Phase 10 Labs — Distributed Inference
Four labs on splitting one model across many GPUs. The arc: prove tensor parallelism's algebra and the one-all-reduce pairing (lab-01), price its communication and derive the within-a-node rule (lab-03), meet the cross-node alternative and its bubble (lab-04), then watch TP=2 split a real model's weights and KV on real hardware (lab-02).
Recommended order: 01 → 03 → 04 → 02. (Directory numbers predate labs 03–04: math,
bill, alternative, demo.) CPU labs follow the standard contract — starter.py (your
work), solution.py (reference), test_lab.py (the spec); default runs the solution,
LAB_IMPL=starter grades yours.
# Whole phase (GPU tests auto-skip without CUDA):
pytest phase-10-distributed-inference/labs -m "not gpu"
# Grade yourself on one lab:
LAB_IMPL=starter pytest phase-10-distributed-inference/labs/lab-01-tp-sharding-math -q
Contents
- lab-01-tp-sharding-math
[CPU-OK] - lab-02-two-way-tp
[GPU-OPT] - lab-03-tp-comm-cost
[CPU-OK] - lab-04-pipeline-bubble
[CPU-OK] - What you can do after this phase
Labs
lab-01-tp-sharding-math [CPU-OK]
Tensor parallelism as provable algebra: column-parallel (slice outputs, all-gather)
and row-parallel (slice inputs, all-reduce) reconstruct the dense result exactly, and
the Megatron column→row pairing makes a whole MLP cost one all-reduce — asserted by
a counter, not claimed. Includes the divisibility constraint that caps real TP sizes.
Skills: the two shardings; communication designed out, not optimized out; mapping to
ColumnParallelLinear/RowParallelLinear.
lab-02-two-way-tp [GPU-OPT]
tensor_parallel_size=2 live: two worker processes, 1.24 + 1.24 = 2.48 GiB of
weights, per-rank KV blocks, and output matching TP=1 (to the last ulp's mercy). The
observable surface of TP — and how to reconcile every log line against labs 01/03.

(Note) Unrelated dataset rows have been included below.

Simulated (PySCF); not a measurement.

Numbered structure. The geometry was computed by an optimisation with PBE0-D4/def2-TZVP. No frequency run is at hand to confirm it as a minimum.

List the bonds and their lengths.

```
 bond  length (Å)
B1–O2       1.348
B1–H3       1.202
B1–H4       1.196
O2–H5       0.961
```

Annotated capture included. Skills: reading per-rank memory/block reports; lockstep
workers and the slowest-rank rule; when two TP=1 replicas beat TP=2.
lab-03-tp-comm-cost [CPU-OK]
The bill: 2 all-reduces × 32 layers × an 8 KB decode payload, priced with the ring formula on NVLink, PCIe, and Ethernet. Derives "TP within a node, never across" as an assert (>40% of the step lost to latency on 10 GbE) — and the subtler split: decode comm is latency-bound, prefill comm is bandwidth-bound, so the right interconnect depends on the workload. Skills: the ring all-reduce cost model; latency vs bandwidth regimes; pricing EP's all-to-all with the same tools.
lab-04-pipeline-bubble [CPU-OK]
The cross-node alternative: stages by layer, one activation handoff per boundary —
and the bubble, (p−1)/(p+m−1), derived twice (algebra and a simulated schedule grid
that must reconcile exactly). p=8 under a 10% bubble budget needs 63 in-flight
microbatches: PP's economics are batch economics. Skills: fill-drain geometry; PP
buys throughput and nothing for latency; TP×PP composition; stragglers, third
appearance.
What you can do after this phase
Decide, from arithmetic, how to place a model on a cluster: minimum TP for fit, TP vs data-parallel replicas for throughput, TP×PP composition across nodes, and what each choice costs in collectives or bubbles; read a distributed deployment's startup logs as a checksum of the sharding; and debug the classics (slow rank drags the ensemble, cross-node TP melting p99, PP starving at low traffic) from models you built rather than lore. Phase 15 splits the workload (prefill from decode) where this phase split the model.